Apple supporters are a hailing a New York court ruling as a big win in the company’s battle against a federal order demanding that it unlock the iPhone of one of the San Bernardino shooters.
“Apple: 1. Government: 0,” said Scott Vernick, head of the data security and privacy practice at Fox Rothschild.
Onlookers, including Apple, say that Orenstein’s decision sets an important, if non-binding, precedent that could have a significant impact on how California judge Sheri Pym rules on the case involving San Bernardino shooter Syed Rizwan Farook.
Because of the many parallels between the two cases, a senior Apple executive told reporters on Monday, “it’s going to have some persuasive effect for the magistrate in California. I think she will read it, I think she will analyze the arguments and I think that she will be persuaded by the arguments.”
The government’s New York request hinged on the same 18th-century law that it is citing to force Apple to write software disabling certain key security provisions on Farook’s phone.
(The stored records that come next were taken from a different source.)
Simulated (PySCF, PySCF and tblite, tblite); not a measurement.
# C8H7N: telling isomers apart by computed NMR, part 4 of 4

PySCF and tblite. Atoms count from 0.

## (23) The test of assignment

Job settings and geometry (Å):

The 1789 All Writs Act allows federal judges to compel others to help the government perform its duties, so long as requests are “agreeable to the usages and principles of law,” Orenstein writes.
But, he writes, under those conditions “the relief the government seeks is unavailable because Congress has considered legislation that would achieve the same result but has not adopted it.”
This is because a different law, the Communications Assistance for Law Enforcement Act, or CALEA, already gives law enforcement a legal pathway to extract data from companies’ devices — but it doesn’t cover “information services” companies like Apple.
Congress has debated amending the law to include tech companies like Apple and Google, but it hasn’t acted. Orenstein agreed with Apple in his opinion that the company’s omission from CALEA constitutes a conscious decision by Congress.
Supporters of Apple’s position in the San Bernardino case have immediately latched onto this analysis as supportive of their position that if the FBI gets what it wants, it will have inappropriately bypassed Congress to expand the usage of the law.
“I think we can acknowledge that if you succeed, you will have won the authority to access encrypted devices at least for now,” Judiciary Committee ranking member Rep. John Conyers (D-Mich.) said to FBI Director James Comey during a Tuesday hearing on the matter.
Comey has repeatedly argued All Writs is an appropriate tool that government has “used for hundreds of years so that courts can have their orders' given effect.”
Apple hopes that Pym will come to the same conclusion.
“The logic that enabled a judge in the Eastern District of New York to find that Apple is correct in arguing that the government does not have the authority to seek what it is asking for would apply even more to the circumstance we face in San Bernardino,” the Apple official said Monday.
Seemingly bolstering arguments that the case will impact Pym’s decision is Orenstein’s assessment that, technologically, the government’s demands regarding Farook’s phone are much higher than its demands regarding Feng’s.
In New York, the government wanted Apple to simply unlock the device, which was running the older iOS 7 operating system. Apple has said it is technically capable of doing so, but would only do so under court order.
In California, the FBI wants Apple to write a piece of software that would override an iOS 9 failsafe on Farook’s iPhone 5s, allowing the FBI to then hack into the device. Because the phone is running a newer operating system with stiffer encryption, neither Apple nor the FBI can unlock the phone without creating a new operating system.
The software does not currently exist and Apple contends that it is “too dangerous to create.”
Critics of the FBI’s position have repeatedly argued that forcing a private company to manufacture a deliberately flawed product is an Orwellian overreach under All Writs, which requires that requests not be “unduly burdensome.”
Orenstein wrote in his Monday decision that what the government is seeking in California constitutes “more intrusive relief” than what it demanded in New York.
The Apple executive has argued that the finding, which appears in a footnote, “does support our position.” Outside onlookers seem to agree.
“If one judge found something less intrusive to be impermissible, then it would stand to reason that some other judge would find something that is more intrusive to be impermissible,” Vernick said.
The FBI, meanwhile, has sought to characterize its attempts to gain access to locked devices as unique to each investigation. Comey has repeatedly argued that the San Bernardino case only impacts Farook’s phone.
“The FBI focuses on case and then case and then case,” he said last week. “The San Bernardino litigation is not about us trying to send a message or establish some precedent, it really isn’t. It’s about trying to be competent in investigating something that is an active investigation.”
As for the New York case, he said Tuesday that he had not yet read Orenstein’s opinion.
The Department of Justice has already asked that the judge review his decision.
“This phone may contain evidence that will assist us in an active criminal investigation, and we will continue to use the judicial system in our attempt to obtain it,” the Justice Department said in a statement reacting to Monday’s decision.